If you’re falling under the burden of your unsecured debt, you are not alone. You’re among thousands who are grappling with spiraling debt, but there is help for you. Consolidating your debt is one of the best ways to deal with spiraling debt and allow you to eventually dig yourself out of that mountain of debt. You will only have a single payment to keep up with every month, and you can even end up paying less than the total you were paying on all your loans before consolidation.
This article gives important information you must know before going for debt consolidation to ensure that you make the best of your choice.
1. Get your credit report
The most important thing to do is to get a current copy of your credit report and ensure that all the entries reflect the current state of accounts. Your credit report plays a part in the kind of debt consolidation loan you can get, so be sure that it’s accurate. In addition, you credit report will inform you about the best way to go about consolidating your debt.

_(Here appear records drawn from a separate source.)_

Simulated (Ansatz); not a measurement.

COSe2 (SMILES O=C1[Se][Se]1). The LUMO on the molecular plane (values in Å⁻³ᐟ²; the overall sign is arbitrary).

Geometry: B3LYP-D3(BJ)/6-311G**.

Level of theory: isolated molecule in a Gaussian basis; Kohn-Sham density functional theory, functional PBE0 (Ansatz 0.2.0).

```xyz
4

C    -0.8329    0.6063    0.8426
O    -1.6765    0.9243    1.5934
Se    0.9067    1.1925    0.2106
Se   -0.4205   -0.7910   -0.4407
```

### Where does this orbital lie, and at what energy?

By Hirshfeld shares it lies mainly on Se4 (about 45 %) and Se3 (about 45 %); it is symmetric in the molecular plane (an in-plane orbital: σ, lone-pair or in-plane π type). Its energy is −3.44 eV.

If there’s an erroneous entry, dispute it by using the form on the credit reporting website. You should back this with a written mail outlining your contention as well as the relevant documents to support your claim. Once you have your credit report, you can negotiate with lenders to withdraw bad reports in return for your paying off all their money so that you win on both fronts.
2. Know all your options
As stated, your credit report could limit the options you have for debt consolidation. Below are the most common methods used:
• Consolidation credit cards – These are used to consolidate high-interest credit cards (above 17 percent). Your credit balances are transferred to a lower-interest card which means you’ll end up with lower monthly payments and also save on the financing cost. With a good credit score, you may even qualify for a zero-interest credit card which allows you up to 18 months to pay off the amount
• Consolidation loans – Personal debt consolidation loans charge simple interest and allow you to repay for three to five years. They are available with credit unions and banks, but you need to study the lender’s requirements as well as investigate their debt consolidation reviews so that you get the best loan available for you. Online lenders (provided they are reputable) often have even lower interest rates and more flexible terms than conventional lenders.
• Debt management plans – These are for people with serious debt problems such as huge debt with bad credit scores. You should consider turning to nonprofit credit counseling agencies that will help you to work on a debt management plan. The agency will pay your lenders directly after negotiating with them, and so you’ll make a single payment to the agency each month until you’re debt-free.
Choose the option that gives you the most savings depending on your situation. You can also approach a financial advisor if you’re not sure about which option to take.